Forget stockpiles of toilet paper, the fastest download speed, and all the streaming services, having a dog has become the newest must-have item in Quebec. Besides being man’s best friend, these furry little things are now your way of bypassing $6,000 tickets.

The hefty fines have also resulted in the fear of actually being outside. If you’re in transit anytime after 7 pm, you might notice some drivers seem to be driving a lot faster. Because zooming through a residential zone is fine now — so long as you get home before curfew, right?

Indoor activities have been limited since March but now the outdoors, in general, is being tampered with. An evening hike up the mountain in the fall was perfectly legal. But now, you have to beat the clock to get to the top and back home before 8 pm.

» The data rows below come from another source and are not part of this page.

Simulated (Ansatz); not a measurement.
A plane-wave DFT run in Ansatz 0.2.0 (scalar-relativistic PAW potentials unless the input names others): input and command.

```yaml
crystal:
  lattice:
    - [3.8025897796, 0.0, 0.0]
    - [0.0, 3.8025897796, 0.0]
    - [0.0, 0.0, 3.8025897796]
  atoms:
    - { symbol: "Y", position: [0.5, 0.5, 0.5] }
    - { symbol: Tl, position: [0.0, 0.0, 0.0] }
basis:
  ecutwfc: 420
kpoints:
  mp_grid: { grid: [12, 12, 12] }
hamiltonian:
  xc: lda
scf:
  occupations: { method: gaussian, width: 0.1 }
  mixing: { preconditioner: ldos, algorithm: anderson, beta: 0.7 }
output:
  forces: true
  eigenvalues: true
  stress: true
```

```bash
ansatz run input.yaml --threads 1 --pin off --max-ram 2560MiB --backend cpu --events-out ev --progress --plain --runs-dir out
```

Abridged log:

In an email with the Public Health Agency of Canada, a media relations employee told me that adults, including seniors, should be getting 20 minutes of outdoor time per day in order to reap the highest amount of health benefits.

Are you getting 20 minutes of daily fresh air since the curfew has gone into effect? Because I spent the first Monday after curfew with actually zero minutes outside. Quebec has shaved 10 hours off of outdoor time to the clock every day. After work and dinner on weekdays, we realistically only have an hour of outdoor time a day and it feels like a chore to schedule in fresh air time on a daily basis.

On the third day of curfew, I took my garbage out at 8:04 pm (and I’ve never felt more alive.)